He also wisely leaves room for the reader to disagree. He never speaks down at the reader or authoritatively; he never pulls the don't-look-behind-the-curtain Oz thing that too many non-fiction writers fall prey to. And the result is an extremely well-written, wildly informative, entertaining book; one that, for me, has put the origins of some of the movies and directors I don't like (Wes Craven for one) in a new light.
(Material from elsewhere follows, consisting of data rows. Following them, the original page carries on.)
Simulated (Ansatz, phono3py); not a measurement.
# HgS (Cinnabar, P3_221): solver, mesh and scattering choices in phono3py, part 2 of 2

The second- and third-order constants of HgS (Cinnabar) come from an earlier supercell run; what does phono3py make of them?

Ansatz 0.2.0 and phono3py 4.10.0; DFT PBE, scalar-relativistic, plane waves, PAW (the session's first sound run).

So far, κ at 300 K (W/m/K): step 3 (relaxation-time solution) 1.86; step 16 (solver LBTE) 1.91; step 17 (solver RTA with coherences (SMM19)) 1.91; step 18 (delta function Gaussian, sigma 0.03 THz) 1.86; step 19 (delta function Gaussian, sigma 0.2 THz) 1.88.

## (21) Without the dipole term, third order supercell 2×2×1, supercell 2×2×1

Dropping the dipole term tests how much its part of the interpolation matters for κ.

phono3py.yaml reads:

As much as I enjoyed SHOCK VALUE, I was terribly disappointed with
BFI's JAWS by Antonia Quirke. Quirke's approach was very heavy handed; consistently attributing subtext to the film without giving evidence (for one, insisting that Ellen Brody was contemplating divorce, essentially from scene one of the movie...a plot that was in the Benchley book, but not in the film). Huge swaths of this book was written in a strange, novelization style, voicing strange, tangental thoughts from the characters. And a poorly written novelization at that. There's some interesting tidbits here, but overall, a huge disappointment.
More successful is
Anne Billson's BFI take on Carpenter's THE THING. She better places the film in its historical context (why it flopped, why most critics originally panned it), and then goes through a plot synopsis and scene by scene breakdown. I found her defense of Carpenter's miminalist approach to the characters especially effective, as well as the comparison to the original novella, Who Goes There?